2) How much experience do you have with Agile or Scrum projects?

  • 12% – 10+ projects
  • 9% – 5-10 projects
  • 20% – 3-4 projects
  • 16% – 2 projects
  • 8% – 1 project
  • 33% – no experience

3) If you have been the data architect or data modeller on an Agile project, how satisfied were you with the results?

  • 22% – very satisfied
  • 46% – fairly satisfied
  • 32% – not satisfied

Analysis

What I took from these responses are that the majority of people feel that Agile isn’t that important to them. But I hope there is some light at the end of the tunnel as a good percentage of Data Modellers have not been on an Agile project or have only been on 1 Agile project. (41%) In addition, of the ones that were on Agile projects, 68% reported that they were either very satisfied or fairly satisfied. Those are encouraging numbers. Although some Data Modellers don’t think Agile is important to them, there seems to be a correlation that once they are exposed to the methods, they view them as positive.

Dimensional Modelling

Those of you that have read my blogs have seen my positive comments on Dimensional Modelling. Another concern I had with the results of the survey are the percentage of Data Modellers that feel understanding Dimensional Modelling concepts are not important to them.

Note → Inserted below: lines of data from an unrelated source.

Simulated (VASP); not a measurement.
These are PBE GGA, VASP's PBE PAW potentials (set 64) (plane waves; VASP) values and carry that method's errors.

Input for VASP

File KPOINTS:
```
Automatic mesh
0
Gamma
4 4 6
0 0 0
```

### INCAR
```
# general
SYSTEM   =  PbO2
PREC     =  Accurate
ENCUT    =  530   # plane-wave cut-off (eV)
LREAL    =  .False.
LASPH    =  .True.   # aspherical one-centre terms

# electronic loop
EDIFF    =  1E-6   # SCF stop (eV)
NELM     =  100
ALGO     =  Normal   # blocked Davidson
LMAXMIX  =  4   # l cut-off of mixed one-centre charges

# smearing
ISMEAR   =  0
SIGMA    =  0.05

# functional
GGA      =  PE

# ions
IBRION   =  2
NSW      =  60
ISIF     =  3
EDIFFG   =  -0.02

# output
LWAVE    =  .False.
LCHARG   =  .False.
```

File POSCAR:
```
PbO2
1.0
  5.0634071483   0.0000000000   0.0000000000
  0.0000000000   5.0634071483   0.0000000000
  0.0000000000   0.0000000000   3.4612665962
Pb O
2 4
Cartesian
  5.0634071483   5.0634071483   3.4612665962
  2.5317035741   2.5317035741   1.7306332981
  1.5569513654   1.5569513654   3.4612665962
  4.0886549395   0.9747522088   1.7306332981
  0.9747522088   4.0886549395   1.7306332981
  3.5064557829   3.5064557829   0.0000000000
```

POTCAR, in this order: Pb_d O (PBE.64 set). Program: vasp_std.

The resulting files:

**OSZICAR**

  • 28% thought it was important (1-3 on a scale of 10)
  • 34% were neutral (4-6 on a scale of 10)
  • 40% thought it was not important (7-10 on a scale of 10)

Given that all Data Modellers have had to model the data to support reporting, this is a somewhat concerning statistic. Dimensional Modelling is not something new as well, not like XML and No SQL data stores. Shockingly 62% felt that knowledge of XML and No SQL Data Stores are not important to them.

Summary

I think we have a ways to go to encourage the adoption of new processes, methods, and technologies in the Data Modelling and Database professions. Even within our own profession, items like Dimensional Modelling still lack full acceptance.

I would encourage every Data Modeller out there to learn about Agile and Agile methods. As we move into the second decade of Agile, its adoption is increasing and it will affect every type of project in the future. Understanding the methods will help the Data Modeller determine how best to integrate with Agile methods and practices.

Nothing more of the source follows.